I remember a time when I had envisioned myself doing this, doing my own groceries, doing the mundane job of taking care of yourself, being the woman I always imagined myself to be.  I had imagined myself content, happy , an independence of sort that I had dreamt of all my life. Why does it feel so crippling then, why didn’t I see this coming? I wonder if all my dreams realised would end in me turning on the dream to wipe a tear . If all my ambitions realised will be wounded and blurred with tears somehow. I fear if nothing would bring true happiness to me without the people I love the most to share it with. In a terror of realisation I call my mother and tell her I miss her and she tells me, “ Buy some chocolates that you love, nothing makes you happier” So I do just that. Being alone is something to be learned for women like me, somehow everything that you do feels terrifyingly wrong in the absence of authority. I imagined if she was here she would place her hand on mine on the counter, and that would be her way of saying ‘you’re allowed to be happy darling, with or without me.’ 

When romance doesn’t save you

This tropical little town of where my father was born and raised , has me taking cold showers and wearing cotton shirts all year round. It’s December and I wake up to the sun streaming through and a skin that is drenched. But it’s always sweet smelling , our house. My mother’s carefully planted flowers , fragrant and blooming like no other sits right outside my balcony, with the occasional breeze comes the sweet scents of the morning. I enjoy waking up to this, in my heart I know I would always be a creature of the city, but it helps me enjoy these moments more and keep them close to my heart. This earth, this wetness, my mother’s flowers on my father’s land. This is where I  write from today. Today, after what feels like an eternity of not being able to find something to say, I have nothing spectacular but, sipping my muddy espresso, watching the hibiscus flowers bathe itself in the early morning dew, I can’t help myself.

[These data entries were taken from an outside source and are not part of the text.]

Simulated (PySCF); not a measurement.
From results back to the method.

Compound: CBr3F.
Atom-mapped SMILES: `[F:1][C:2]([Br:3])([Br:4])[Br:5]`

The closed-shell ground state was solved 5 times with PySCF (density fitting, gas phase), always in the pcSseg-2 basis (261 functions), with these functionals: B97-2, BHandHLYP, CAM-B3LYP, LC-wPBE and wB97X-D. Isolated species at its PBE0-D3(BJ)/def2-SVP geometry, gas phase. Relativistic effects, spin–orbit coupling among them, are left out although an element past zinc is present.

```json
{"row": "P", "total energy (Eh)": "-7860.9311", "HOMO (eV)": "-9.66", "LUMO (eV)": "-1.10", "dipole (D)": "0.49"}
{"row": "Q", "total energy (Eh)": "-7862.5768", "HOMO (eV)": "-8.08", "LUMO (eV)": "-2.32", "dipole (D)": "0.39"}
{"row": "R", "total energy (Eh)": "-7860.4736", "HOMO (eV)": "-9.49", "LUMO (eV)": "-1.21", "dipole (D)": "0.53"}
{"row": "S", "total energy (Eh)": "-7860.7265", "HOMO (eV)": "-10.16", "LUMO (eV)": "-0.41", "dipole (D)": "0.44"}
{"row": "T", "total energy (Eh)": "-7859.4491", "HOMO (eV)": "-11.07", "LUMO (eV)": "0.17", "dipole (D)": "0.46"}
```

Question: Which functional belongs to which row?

When I entered my twenties with a heavy and beaten heart, I had thought to myself that I would never experience pain greater than this, pain of love is the greatest, I had declared. I was convinced romantic love, was the worst kind of tragedy to happen to a woman like me. Ofcourse I was wrong, there are worse things to happen to a woman like me, love was just one of them.

As I turned 21, I was in more pain than I could’ve imagined, and it was nothing romantic, which troubled me even more. “How was I to ever survive or fight something that had no romance” I asked myself mid-sobbing , “I don’t know anything outside of it, don’t you know I have been raised this way, I am all heart and no brain”. I spent a lot of my time romanticizing what was being thrown at me, ofcourse what I realised is that you cannot romanticise your own failures , at least I couldn’t. I was forced to face my failure, inadequacy, creative and artistic blocks with a straight head and it broke my heart like no other lover. I had lived 21 years convinced my romance is my art and my talent and my self. And then it no longer was. Everything I had learned, everything I knew of the world ceased to exist. All the colours I recognized and knew of the world and carried from my childhood no longer existed. It was all black and white and grey. Without it, I no longer recognized joy, or even sadness or love, couldn’t remember the child I used to be or the heart I used to have.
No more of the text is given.